Week 1 Exercise 6 - test doesn't pass

Hi all,

My code runs but doesn’t output the correct answer. Any clue? Thanks in advance for your help!

The question: forward_propagation_with_dropout

Implement the forward propagation with dropout. You are using a 3 layer neural network, and will add dropout to the first and second hidden layers. We will not apply dropout to the input layer or output layer.

Instructions: You would like to shut down some neurons in the first and second layers. To do that, you are going to carry out 4 Steps:

1. In lecture, we dicussed creating a variable 𝑑[1]
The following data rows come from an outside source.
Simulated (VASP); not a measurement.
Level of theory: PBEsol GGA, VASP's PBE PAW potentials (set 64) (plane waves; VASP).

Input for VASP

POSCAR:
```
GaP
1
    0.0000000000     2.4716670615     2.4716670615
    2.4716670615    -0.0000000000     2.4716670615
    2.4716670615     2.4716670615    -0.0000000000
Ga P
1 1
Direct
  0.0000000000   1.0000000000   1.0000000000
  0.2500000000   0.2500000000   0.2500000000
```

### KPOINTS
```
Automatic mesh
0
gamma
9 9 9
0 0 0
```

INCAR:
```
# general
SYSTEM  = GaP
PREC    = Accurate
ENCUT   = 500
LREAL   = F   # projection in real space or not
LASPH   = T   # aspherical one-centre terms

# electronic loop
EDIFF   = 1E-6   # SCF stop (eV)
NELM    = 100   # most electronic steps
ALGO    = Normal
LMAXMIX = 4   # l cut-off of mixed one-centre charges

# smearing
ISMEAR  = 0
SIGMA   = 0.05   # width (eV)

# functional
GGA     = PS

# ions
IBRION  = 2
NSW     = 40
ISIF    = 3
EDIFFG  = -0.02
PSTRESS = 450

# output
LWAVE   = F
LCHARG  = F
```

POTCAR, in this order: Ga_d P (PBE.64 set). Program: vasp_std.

with the same shape as 𝑎[1] using np.random.rand() to randomly get numbers between 0 and 1. Here, you will use a vectorized implementation, so create a random matrix 𝐷[1]=[𝑑1𝑑1…𝑑1] of the same dimension as 𝐴[1]* .

• Set each entry of 𝐷[1]

1. to be 1 with probability (keep_prob), and 0 otherwise.

Hint: Let’s say that keep_prob = 0.8, which means that we want to keep about 80% of the neurons and drop out about 20% of them. We want to generate a vector that has 1’s and 0’s, where about 80% of them are 1 and about 20% are 0. This python statement:
X = (X < keep_prob).astype(int)

is conceptually the same as this if-else statement (for the simple case of a one-dimensional array) :

for i,v in enumerate(x):
    if v < keep_prob:
        x[i] = 1
    else: # v >= keep_prob
        x[i] = 0

Note that the X = (X < keep_prob).astype(int) works with multi-dimensional arrays, and the resulting output preserves the dimensions of the input array.

Also note that without using .astype(int), the result is an array of booleans True and False, which Python automatically converts to 1 and 0 if we multiply it with numbers. (However, it’s better practice to convert data into the data type that we intend, so try using .astype(int).)

3. Set 𝐴[1]

to 𝐴[1]∗𝐷[1]. (You are shutting down some neurons). You can think of 𝐷[1]* as a mask, so that when it is multiplied with another matrix, it shuts down some of the values.

• Divide 𝐴[1]
  by keep_prob. By doing this you are assuring that the result of the cost will still have the same expected value as without drop-out. (This technique is also called inverted dropout.)

My answer

{moderator edit - solution code removed}

Notice that the shapes you are using for “mask” matrices are derived from the bias vectors, so you will be treating each column of A the same way because of “broadcasting”. That’s not what the instructions intended: they tell you to make the shape of the mask directly the shape of the corresponding A value, which means that each sample will be treated differently in terms of which neurons are dropped.

This is an interesting point to consider: does it make sense to treat each sample the same within a given minibatch or not? This topic has come up a number of times before and here’s a thread which discusses this in more detail and actually shows some experiments comparing the results of the two methods of implementing dropout.

Regardless of the conclusion of any research on the alternatives, in order to pass the tests here you have to make your code conform to the “each sample is handled differently” strategy.